The Blood of the Poet
Few poets of this century have so mapped the agonies and ecstasies of religious devotion as William Everson. Everson, who published under the name of “Brother Antoninus” when he was a lay brother in the Dominican order, wrote a psychologically confessional poetry focusing upon his self-doubts, his “dark nights of the soul,” his difficulties in reconciling his erotic and literary proclivities with his Catholicism.
THE BLOOD OF THE POET was published at almost exactly the same time that the elderly poet died at his Santa Cruz home in the spring of 1994. It is a thoughtfully compiled collection that offers an eloquent testimony to the complexity of the poet’s thinking. The earliest poems here are reflections on the human evil unleased during wartime. (Everson was a conscientious objector during World War II.) The later poems are pantheistic celebrations of eroticism and Nature.

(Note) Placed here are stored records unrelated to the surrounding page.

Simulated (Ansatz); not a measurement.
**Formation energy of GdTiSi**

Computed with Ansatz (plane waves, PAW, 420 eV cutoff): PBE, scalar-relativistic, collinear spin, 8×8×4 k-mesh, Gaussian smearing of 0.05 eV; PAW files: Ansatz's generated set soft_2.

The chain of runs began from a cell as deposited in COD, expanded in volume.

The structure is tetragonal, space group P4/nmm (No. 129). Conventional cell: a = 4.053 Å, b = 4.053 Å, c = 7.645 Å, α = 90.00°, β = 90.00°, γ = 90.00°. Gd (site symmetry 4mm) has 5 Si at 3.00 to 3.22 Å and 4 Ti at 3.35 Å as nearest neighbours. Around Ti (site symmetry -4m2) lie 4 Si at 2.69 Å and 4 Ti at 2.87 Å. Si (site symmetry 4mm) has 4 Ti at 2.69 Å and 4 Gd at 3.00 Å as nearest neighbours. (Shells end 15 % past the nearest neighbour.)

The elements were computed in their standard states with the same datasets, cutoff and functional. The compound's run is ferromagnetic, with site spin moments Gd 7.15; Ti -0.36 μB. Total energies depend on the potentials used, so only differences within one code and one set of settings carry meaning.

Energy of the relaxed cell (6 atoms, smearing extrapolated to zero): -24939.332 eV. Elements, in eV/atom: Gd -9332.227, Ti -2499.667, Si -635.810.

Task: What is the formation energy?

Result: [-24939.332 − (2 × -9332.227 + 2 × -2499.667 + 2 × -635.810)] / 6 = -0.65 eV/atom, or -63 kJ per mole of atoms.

Everson’s eye for the divinely inspired wonders of Nature makes a poem like “A Canticle to the Waterbirds” a stirring celebration of the speed, color, and personalities of those creatures. His appreciation of the natural world extends even to such topics as drought, lyrically addressed in “Spikehorn.” Even readers with little interest in religious poetry will find their senses refreshed by Everson’s vivid imagery.
At the heart of this book the reader will find concisely crafted interior monologues about one man’s wrestling match with God, a dueling which led him to various identities both within and without the Catholic church over the years. The clarity with which these poems sincerely reflect those struggles of faith makes these poems useful reading to anyone confronting the inner voice of the skeptic.